Tuesday, January 17, 2012

"Ill Met in Lankhmar" by Fritz Leiber

In the final story of Swords and Deviltry, we begin to see why Leiber had such a strong influence on D&D. Indeed, the second act, where our heroes drunkenly hatch a shockingly stupid plan and get neck-deep in trouble as a result, should sound familiar to any RPG player. We are all too delighted to see them narrowly escape, or at least it seems until the story reveals its tragic ending.

While the madcap drunken adventure of fools barely skating by a likely doom is the heart of many a D&D session, what impressed me the most was the first act of the story, where Fafhrd and Gray Mouser meet, get drunk, and introduce their respective girlfriends. Many details here, from the rickety staircase to the clipped dialogue, reminded me greatly of John Fante's Bandini novels (as well as his imitator, Charles Bukowski), depicting hard-edged blue-collar folks living as best they can.

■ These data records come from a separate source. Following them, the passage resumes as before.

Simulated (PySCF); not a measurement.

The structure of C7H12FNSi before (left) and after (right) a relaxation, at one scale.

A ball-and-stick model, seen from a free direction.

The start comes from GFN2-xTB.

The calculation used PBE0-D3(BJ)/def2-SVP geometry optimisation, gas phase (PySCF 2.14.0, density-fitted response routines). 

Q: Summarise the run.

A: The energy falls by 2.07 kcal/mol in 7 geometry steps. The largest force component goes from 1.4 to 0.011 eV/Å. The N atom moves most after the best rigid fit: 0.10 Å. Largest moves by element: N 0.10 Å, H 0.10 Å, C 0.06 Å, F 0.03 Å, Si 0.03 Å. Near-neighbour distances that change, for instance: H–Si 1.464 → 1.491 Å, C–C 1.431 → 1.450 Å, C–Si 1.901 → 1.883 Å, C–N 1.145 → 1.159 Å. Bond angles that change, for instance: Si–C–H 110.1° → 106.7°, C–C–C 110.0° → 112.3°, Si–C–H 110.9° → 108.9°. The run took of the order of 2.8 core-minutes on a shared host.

Hardboiled tales depict an America that no longer exists, when the federal and corporate bureaucratic machinery did not entirely define human life, but instead was divided into hundreds or thousands of tiny fiefdoms. It is best defined, in my mind, in the story of New York. Corrupt in the extreme, but also perhaps more honest in its seediness, one can see glimpses of this in the histories of Tammany Hall, the Lower East Side from "Hell's Kitchen" to the punk clubs and art galleries of the early '80s until it was colonized into "East Village", and even the history of the pulps themselves.

"Ill Met in Lankhmar" was a forceful reminder that Leiber lived in such a world, growing up in Chicago in the 1910s and 1920s, the heyday of the Chicago Outfit. Although I have no way to prove it, I suspect these experiences informed Lankhmar, and should inform our understanding of pulp fantasy of the hardboiled type.